She was happy, too, to take his surname and keep it as an actress. She claims she 'didn't have the guts' to make up something more exotic than Small as her stage name, but love and family loyalty probably had something to do with it. Living by the sea in Fife, she delighted in playing football 'to annoy the boys'.

'It was incredible. It was the girls who were the hackers. I wasn't scared to go in and tackle.'

But when boys became more of a romantic prospect, she shied away from sexual adventure. Working as a waitress in a seaside cafe, she loved to chat up the Glasgow boys on their holidays, just as long as things didn't get too serious.

Then, at 17, she fell in love, and learned how cruel life can be. She had been too shy to go out with the boy a year before, but when he asked her again she said yes. For six weeks they enjoyed a blissful teenage romance. Then one night he failed to turn up for a date. Sharon waited for hours, unable to believe he had stood her up. In fact, he was dead, having suffered fatal injuries in a car crash on the way to pick her up.

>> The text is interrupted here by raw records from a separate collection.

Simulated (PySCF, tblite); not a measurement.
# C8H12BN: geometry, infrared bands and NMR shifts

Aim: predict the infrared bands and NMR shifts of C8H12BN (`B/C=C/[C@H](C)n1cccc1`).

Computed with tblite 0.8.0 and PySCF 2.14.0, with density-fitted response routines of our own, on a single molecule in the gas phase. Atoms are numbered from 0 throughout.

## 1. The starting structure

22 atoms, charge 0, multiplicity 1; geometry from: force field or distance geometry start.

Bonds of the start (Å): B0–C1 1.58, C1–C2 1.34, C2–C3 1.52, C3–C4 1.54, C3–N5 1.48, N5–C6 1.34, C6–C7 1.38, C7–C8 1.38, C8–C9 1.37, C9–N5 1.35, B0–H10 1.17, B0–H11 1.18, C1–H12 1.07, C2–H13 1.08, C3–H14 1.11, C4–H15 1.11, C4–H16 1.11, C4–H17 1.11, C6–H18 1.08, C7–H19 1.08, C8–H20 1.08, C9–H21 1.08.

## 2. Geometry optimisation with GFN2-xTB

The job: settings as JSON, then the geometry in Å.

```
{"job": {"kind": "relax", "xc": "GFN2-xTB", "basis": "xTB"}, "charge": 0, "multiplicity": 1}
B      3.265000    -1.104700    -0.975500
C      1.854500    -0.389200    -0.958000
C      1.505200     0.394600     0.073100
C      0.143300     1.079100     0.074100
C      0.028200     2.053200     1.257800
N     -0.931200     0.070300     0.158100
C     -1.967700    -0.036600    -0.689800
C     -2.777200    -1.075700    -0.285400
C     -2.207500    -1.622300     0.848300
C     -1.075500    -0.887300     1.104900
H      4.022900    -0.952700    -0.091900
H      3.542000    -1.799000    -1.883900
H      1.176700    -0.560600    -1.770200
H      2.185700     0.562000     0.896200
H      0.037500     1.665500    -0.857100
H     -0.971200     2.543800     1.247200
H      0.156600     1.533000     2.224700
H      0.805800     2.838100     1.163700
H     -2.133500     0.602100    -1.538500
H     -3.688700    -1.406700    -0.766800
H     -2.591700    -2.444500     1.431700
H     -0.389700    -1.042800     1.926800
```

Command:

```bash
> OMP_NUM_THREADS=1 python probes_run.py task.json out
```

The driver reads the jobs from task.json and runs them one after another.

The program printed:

'I found out when it had already passed. Nobody knew my phone number to tell me. We hadn't been going out together for very long, it was still at that magical stage.

'So I didn't really get to share it with his family. It was just a personal loss. I learned that tragedies are real things that can happen to you, that sudden loss of someone you love so much. He was the most full-of-life person I had ever met at that point in my life.'

Acting saved Sharon from despair. She won a place to study drama at Kirkcaldy Technical College, despite the mortification of turning up for audition in a tight blue dress and white stilettos, only to find jeans, jumpers and grandad coats were de rigueur among cool students of dramatic art. She knew next to nothing about acting, having had only a bit part in a school musical, but at that audition something happened to the gauche young girl in the sexy, Essex-girl outfit.

'It was like seeing a light or a star. I walked into that room and I thought, "This is where I want to be."

'For me, acting's about that feeling and having the ability to move people, to express feelings in a way that's safe, because it's not you. Let's face it, how often in real life can you get away with just standing up on the table and saying, "Look at me?" It's a form of madness, really.'

Yet acting saved her sanity and the seemingly senseless death of a young man in a car crash gave her the will to do something positive with her own life. After finishing the Kirkcaldy course, she packed her bags and went to London to study at the Mountview Theatre School.

'I just had a feeling of, "You have to go away." My boyfriend's death gave me the courage to leave and go to London. After the loss of such an amazing person, I told myself, "You have to try to make something wonderful about your life and really live".

'If that accident had not happened, I possibly wouldn't have gone. I always wonder. I really fell for him. I might have stayed behind. I possibly wouldn't have gone into acting.'

NONETHELESS, at just 19 and having only ever left Scotland for a school trip to Austria, she found herself in London with just £10 in her pocket. 'I didn't get my grant for six weeks. I just had to go into a bank and beg for a loan. The first flat I was in was absolutely horrible, you didn't want to go into the kitchen or bathroom. I had emergency food parcels sent down from Scotland, with jars of peanut butter.'

Since drama school, Sharon has worked with some famous names, from Robert Carlyle in Hamish Macbeth to Michelle Collins in Sunburn, and now Hugh Grant. Sharon found his public image as a stammering, emotionally inhibited public school stooge for Liz Hurley far wide of the mark.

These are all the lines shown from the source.